Muse and his followers hated unions because unions brought workers together. Muse didn’t want white workers to be forced to work alongside workers of color because they believed white people to be superior in every way.

“Right-to-Work” really meant the right of white workers to work only with other white workers. The movement received funding from large southern corporations because of the promise of anti-strike laws and anti-union policies.

Arkansas was the first state to put RTW laws in place. Muse then campaigned across the south encouraging other states to embrace RTW and to keep their segregation, anti-semitic and anti-labor policies. The southern states were first to embrace RTW because of more discrimination.

RTW officials say there is no racism in their policies now, but RTW still divides workers.

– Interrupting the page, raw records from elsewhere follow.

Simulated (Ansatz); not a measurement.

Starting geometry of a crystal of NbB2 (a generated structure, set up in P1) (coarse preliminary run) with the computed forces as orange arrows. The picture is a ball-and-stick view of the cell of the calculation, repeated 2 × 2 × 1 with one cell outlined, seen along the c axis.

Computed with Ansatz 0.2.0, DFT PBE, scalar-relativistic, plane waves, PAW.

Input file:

In pro-union states, wages are better ($500 or more average per year) and workers have more benefits and better working conditions. Also, when a union signs a contract with a company it has to include non-union workers. In these cases, RTW workers are freeloaders because they receive benefits without paying dues in workplaces with union contracts.

As more states become RTW, poverty level wages stagnate and there are fewer union members. The middle class declines. RTW has not helped Kentucky.

I wonder how many Right-to-Work officials have a picture of their founder, Vance Muse, on their walls.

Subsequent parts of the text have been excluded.